So my 6yr old ds is fighting me tooth and nail to do one letter a day in cursive, even in the air, etc. We tried off and on all last year and made it thru the numbers which he can now read and write, but trying to do any letters is killing all joy of learning in this area. Also, trying to do pre reading skills ala SCM style and is fighting on that as well for sight words/letter sounds/letter magnets making new words. His younger brother, who is 4, is catching on and having fun (so I’ve been just playing at it with him and treats and encouragement, making a big fun to-do) while ds6 just just pouts, refuses or tries to show how smart he is by skipping all of that and tries to write a random word in print all backwards and poorly formed instead of doing the letter sound or whatever we’re doing at the moment.

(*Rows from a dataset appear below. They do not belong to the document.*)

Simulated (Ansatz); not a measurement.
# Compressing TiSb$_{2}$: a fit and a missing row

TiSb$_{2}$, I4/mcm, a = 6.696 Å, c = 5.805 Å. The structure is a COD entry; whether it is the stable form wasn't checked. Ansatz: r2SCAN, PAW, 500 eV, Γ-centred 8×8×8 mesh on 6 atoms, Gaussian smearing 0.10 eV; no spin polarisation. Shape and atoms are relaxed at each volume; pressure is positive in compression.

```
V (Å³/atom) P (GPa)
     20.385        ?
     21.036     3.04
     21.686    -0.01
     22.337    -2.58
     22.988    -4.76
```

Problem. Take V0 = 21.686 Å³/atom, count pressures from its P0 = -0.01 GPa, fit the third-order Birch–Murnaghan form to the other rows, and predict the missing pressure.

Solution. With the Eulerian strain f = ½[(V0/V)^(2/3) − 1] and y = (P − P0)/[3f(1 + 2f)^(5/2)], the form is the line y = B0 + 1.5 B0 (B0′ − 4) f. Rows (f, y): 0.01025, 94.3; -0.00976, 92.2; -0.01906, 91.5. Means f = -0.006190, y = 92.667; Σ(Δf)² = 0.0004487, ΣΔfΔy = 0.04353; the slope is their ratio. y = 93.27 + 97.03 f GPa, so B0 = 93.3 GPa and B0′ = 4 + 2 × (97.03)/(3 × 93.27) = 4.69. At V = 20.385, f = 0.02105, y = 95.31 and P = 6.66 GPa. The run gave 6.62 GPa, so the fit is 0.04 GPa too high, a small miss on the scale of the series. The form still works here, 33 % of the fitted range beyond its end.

Deep sigh. I have tears in my eyes right now. He even slammed his door and wet the floor in his room he was so mad during today’s exercise, all 2 minutes of it. Of course he cleaned it up himself and lost a privilege for acting out that way. I remember feeling the hot flush of failure and pride many times myself as a child and would just give up and go the easy way to avoid feeling like that. How do I curb this/redirect in my son?
Perhaps I should table all efforts with ds6, continue to “play” at these things with ds4 who wants to do it and someday it will just miraculously happen. This isn’t a hill I want to die on right now. But also don’t want him to “win” and also forget what he has been able to write, and letter sounds he does know. Comments, suggestions, anyone?
I can see I am really dealing with 3 issues, now that I’ve typed it all up (pride/stubborness, cursive writing – one letter/number at a time, and beginning reading skills). Oh ladies, Help!
Sounds like your son is frustrated with school for some reason, do you sense any learning issues? If not, then understanding these stubborn issues and improving it with discipline habits may need to be dealt with before trying to do actual school.
Either way, his habit of obedience is of FIRST importance. It is good that he is young and can be molded easier. 🙂
Could he be upset because his little brother seems to be “getting it” and he is finding it really difficult? Could he be feeling insecure or inadequate because of that? Has there been a time ever that he felt excited about learning his letters or numbers? If he is finding it difficult there may (or may not) be an issue. Does he enjoy being read to? Is he more hands on? You could try cutting letters out of sand paper and letting him feel and trace them, or writing in sugar or pudding on a cookie sheet with his finger.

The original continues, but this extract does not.